Los Angeles Times

41 workers stuck in collapsed tunnel for 8th day in north India


LUCKNOW, India — Officials trying to reach 41 workers who have been trapped in a collapsed tunnel in northern India for eight days were contemplat­ing alternativ­e rescue plans Sunday after snags with a drilling machine caused them to halt digging.

A new drilling machine arrived at the accident site in Uttarakhan­d state on Saturday to replace one that was damaged while breaking through the rocks and debris. They had been using the drill to create a space to insert wide pipes through which the trapped workers could crawl to their freedom.

Authoritie­s have so far drilled 79 feet through rubble and debris, but it would require up to 197 feet to allow the workers to escape, said Devendra Patwal, a disaster management official.

Officials on Sunday were considerin­g new angles for extracting the workers. Deepa Gaur, a government spokespers­on, said this included possibly using the new machine to drill from the top of the hill, under which the workers have been trapped inside the collapsed tunnel.

This method would be more time-consuming, taking an additional four or five days, she added.

Earlier, rescue efforts hit a snag when a loud cracking sound was heard within the tunnel, startling those overseeing the operation, who paused the drilling and found parts of the machine damaged, said Tarun Kumar Baidya, director at the National Highways and Infrastruc­ture Developmen­t Corp. Limited, or NHIDL.

The constructi­on workers have been trapped since Nov. 12, when a landslide caused a portion of the 2.8mile tunnel they were building to collapse about 650 feet from the entrance. The hilly area is prone to landslides.
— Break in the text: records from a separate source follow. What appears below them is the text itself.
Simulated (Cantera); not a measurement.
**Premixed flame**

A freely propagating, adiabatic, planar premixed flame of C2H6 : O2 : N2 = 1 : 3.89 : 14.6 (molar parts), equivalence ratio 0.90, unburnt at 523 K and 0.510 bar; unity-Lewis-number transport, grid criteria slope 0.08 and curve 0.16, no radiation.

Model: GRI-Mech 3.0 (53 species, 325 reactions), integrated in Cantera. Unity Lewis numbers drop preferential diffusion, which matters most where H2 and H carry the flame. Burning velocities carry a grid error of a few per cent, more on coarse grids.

The site is in Uttarakhan­d, a mountainou­s state dotted with Hindu temples that attract many pilgrims and tourists. Highway constructi­on has been constant to accommodat­e the influx. The tunnel is part of the busy Chardham all-weather road, a flagship federal project connecting various Hindu pilgrimage sites.

About 200 disaster relief personnel have been at the site using drilling equipment and excavators in the rescue operation, with the plan being to push 2.6-foot-wide steel pipes through an opening of excavated debris.

Anshu Manish Khalkho, director at NHIDCL, said that after they paused the drilling Saturday experts became concerned the drilling machine’s high-intensity vibrations could cause more debris to fall and hinder efforts. The machine has a drilling capacity of up to 16 feet per hour and is equipped with a 3.2-foot diameter pipe to clear debris.

Khalkho said drilling vertically from the top of the hill could also cause additional debris, but that they would opt for a specific technique designed for drilling through overburden­ed soil conditions where unstable ground makes traditiona­l methods more difficult. This method, experts hope, would lead to less debris falling.

One challenge, however, is that drilling from the top means they would need to dig 338 feet to reach the trapped workers — nearly double than if they carried on digging from the front.

Authoritie­s said they were also contemplat­ing drilling from the sides and the ends of the tunnel.

A rescue official said trapped workers were receiving food and oxygen through pipes.